September 22nd, 2014, 8:05 am
* Kingman ** Kingman *
User avatar
  • Joined: August 25th, 2014, 10:28 am
  • Posts: 268

If you've never had homemade horseradish, you're really missing out! The difference between store bought "prepared" horseradish and fresh, homemade horseradish is about as big as the difference between buying a tub of "bbq" at a discount warehouse and making perfect pulled pork on your Yoder! Plus, it's about as easy as can be...

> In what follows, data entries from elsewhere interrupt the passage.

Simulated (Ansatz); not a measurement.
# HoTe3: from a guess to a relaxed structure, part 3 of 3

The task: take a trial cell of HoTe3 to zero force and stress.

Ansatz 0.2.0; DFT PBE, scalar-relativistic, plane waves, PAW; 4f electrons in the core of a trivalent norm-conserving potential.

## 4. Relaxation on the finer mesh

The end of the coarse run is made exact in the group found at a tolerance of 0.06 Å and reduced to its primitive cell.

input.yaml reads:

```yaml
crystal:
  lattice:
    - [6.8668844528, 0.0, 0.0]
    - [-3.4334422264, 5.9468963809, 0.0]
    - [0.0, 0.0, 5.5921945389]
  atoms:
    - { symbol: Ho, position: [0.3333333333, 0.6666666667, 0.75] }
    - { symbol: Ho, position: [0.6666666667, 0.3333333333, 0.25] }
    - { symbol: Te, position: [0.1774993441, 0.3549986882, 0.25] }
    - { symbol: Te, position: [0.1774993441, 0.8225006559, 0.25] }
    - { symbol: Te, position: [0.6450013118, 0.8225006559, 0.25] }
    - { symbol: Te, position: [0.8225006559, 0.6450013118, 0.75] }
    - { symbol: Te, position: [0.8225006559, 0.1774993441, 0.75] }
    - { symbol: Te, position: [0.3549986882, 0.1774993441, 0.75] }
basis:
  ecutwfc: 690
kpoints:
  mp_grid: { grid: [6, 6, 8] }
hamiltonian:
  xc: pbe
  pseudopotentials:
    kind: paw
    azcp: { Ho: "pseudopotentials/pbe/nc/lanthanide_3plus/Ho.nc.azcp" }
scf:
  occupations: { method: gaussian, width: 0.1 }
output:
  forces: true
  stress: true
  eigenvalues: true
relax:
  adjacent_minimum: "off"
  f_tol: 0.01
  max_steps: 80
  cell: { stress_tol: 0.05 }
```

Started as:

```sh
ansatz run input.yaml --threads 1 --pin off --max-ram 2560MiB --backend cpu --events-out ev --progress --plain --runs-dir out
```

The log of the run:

  1. I large piece of horseradish root, typically 8-10" long
  2. distilled white vinegar
  3. cold water
  4. kosher salt
  5. white granulated sugar (optional)

  1. trim ends of horseradish, peel entire root, removing most of the brown areas and dice into approximately 1" pieces
  2. Place horseradish cubes into food processor with about one to two tablespoons of cold water. You don't want it to get watery--1 TBSP may be enough--the water just simply lets the horseradish pulse a bit more smoothly in the food processor, without impacting the strength of the final horseradish blend.
  3. Pulse or blend horseradish and water until well pureed and you have reached the desired consistency--coarse or fine
  4. Carefully open lid of food processor, keeping face well away from lid. WARNING: Freshly ground horseradish is VERY strong and can give you a seriously unpleasant burn to eyes and nose if you're not very careful!! I always keep my face at arm's length away at this point.
  5. Add distilled vinegar, salt and optional sugar.
    a. There is a choice to be made here. The strength of your horseradish is highly dependent on how long you wait to add the vinegar to the ground horseradish. The longer you wait (up to 3-5 minutes), the stronger it will get. So, I find that adding vinegar within 30 to 60 seconds after pureeing is plenty for me (and, I love hot, spicy food). If you want killer horseradish, then just wait 2-3 minutes before adding the vinegar.
    b. The amount of vinegar that you add is really to adjust the consistency of the horseradish to your personal taste preference. As little as a tablespoon will stabilize the horseradish oils, but I find that I usually add closer to 1/4 to 1/2 cup, depending on how wet (smooth paste) vs. dry (more like a thick relish) I want it.
    c. Add a good pinch or two of kosher salt and about a teaspoon of white granulated (table) sugar.
    d. Pulse again to incorporate all ingredients.
    e. Transfer to Ball/Mason jar or other container for storage, again keeping it at arm's length while scraping it into the jar.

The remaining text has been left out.